In California earlier this month, the South Coast Air Quality Management District (SCAQMD) board voted to petition the federal government to adopt tougher emission standards for large trucks to help the region meet its clean air goals. Heavy-duty trucks are the largest source of smog-forming emissions in the four-county air district.
“The technology for these reductions is available,” said SCAQMD Chairman William Burke.”The federal government needs to step up and require near-zero emission standards for all new trucks nationwide.”
SCAQMD officials point out that the district has led an effort the past three years to develop near-zero emission CNG engines for refuse-hauling trucks. The 8.9-liter engine, produced by Cummins Westport Inc., recently won certification from the California Air Resources Board (CARB) (see Daily GPI, Oct. 8, 2015).
The air regulatory district is currently working with Cummins Westport and others to develop a larger, near-zero emission engine that it thinks will be appropriate for goods-moving trucks. SCAQMD urged the federal Environmental Protection Agency to do what CARB is about to do — establish a near-zero emissions standard for heavy-duty trucks.
Meanwhile, last week two Rice University engineering researchers, citing recent reports of methane leakage in the natural gas supply chain, advised using natural gas for power plants, but not to replace gasoline or diesel fuel in vehicles. The two said replacing gasoline and diesel in vehicles with natural gas results in no significant reduction in greenhouse gas (GHG) emissions.

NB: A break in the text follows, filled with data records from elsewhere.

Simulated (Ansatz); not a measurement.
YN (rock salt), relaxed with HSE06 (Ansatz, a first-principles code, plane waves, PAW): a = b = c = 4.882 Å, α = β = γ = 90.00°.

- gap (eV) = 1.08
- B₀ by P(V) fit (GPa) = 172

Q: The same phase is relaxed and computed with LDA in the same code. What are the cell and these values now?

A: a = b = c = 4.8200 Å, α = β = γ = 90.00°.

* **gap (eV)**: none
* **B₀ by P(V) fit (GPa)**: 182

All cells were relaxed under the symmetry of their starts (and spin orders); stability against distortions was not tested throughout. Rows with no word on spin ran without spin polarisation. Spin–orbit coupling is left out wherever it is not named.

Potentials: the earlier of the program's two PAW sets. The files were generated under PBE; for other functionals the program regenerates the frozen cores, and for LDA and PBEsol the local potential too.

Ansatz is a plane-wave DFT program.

The two, Daniel Cohan and Shayak Sengupta, said their study, “Net Greenhouse Gas Emissions Savings from Natural Gas Substitutions in Vehicles, Furnaces and Power Plants, “looked at the full fuel cycle and found “the greatest emission reductions can be achieved by replacing existing coal-fired power plants or fuel oil furnaces,” Substitution of natural gas in light-duty natural gas vehicles (NGV) and transit buses in the vehicle sector did not make the grade.
They based their claim on reports by other researchers that have found that leaks in the natural gas delivery chain to get CNG and liquefied natural gas (LNG) to end-users in transportation can offset gas’ climate change advantages in the transportation sector (see Daily GPI, May 20, 2015).
In other actions, the California Energy Commission (CEC) last Wednesday approved $4.3 million in grants for projects aimed at increasing the efficiency of natural gas technology in transportation and several other sectors. These include funds to the city of Petaluma north of San Francisco to design and operate an anaerobic digestion system to produce 150,000 gasoline gallon equivalents (GGE) of renewable natural gas (RNG) from food and beverage waste and use fueling refuse trucks in the city.
A second CEC grant for $1 million was awarded to the Gas Technology Institute to develop and demonstrate an advanced NGV engine to be installed in 18 vehicles, ranging from delivery trucks to school buses. The engine is part of the SCAQMD’s efforts to improve air quality in Southern California.
In expanding the use of RNG, Newport Beach, CA-based Clean Energy Fuels Corp. said that Texas-based Dillon Transport has committed to using its brand of RNG, Redeem, in its trucks. The initial supplies will come from Clean Energy’s Irving Boulevard station in Dallas. Dillon also will use Redeem when fueling its vehicles in San Antonio, Midland/Odessa, and Houston.
Dillon currently operates 262 NGV trucks, mostly Paccar (Kenworth and Peterbilt) vehicles. Six are fueled with LNG, and the rest use CNG. A little less than half of Dillon’s vehicles were fueled by CNG last year, but CNG accounted for 60% of the miles driven, the company told Fleets & Fuels newsletter.
In the marine sector, at least two boatbuilders now are offering CNG options, including a hybrid variant. Intrepid Powerboats and Dusky Marine are among the boat makers now offering the Blue Gas Marine CNG systems as an option on their boats.
A factory installation of a Dusky 252FC fisherman’s boat was displayed in February at the Miami International Boat Show. Blue Gas Marine has indicated that it is accelerating its work on CNG for boats with gasoline engines, prompting a bi-fuel upfit that can cut costs with a dual fuel gasoline-CNG “advanced hybrid CNG system,” using fuel tanks from Hexagon Lincoln.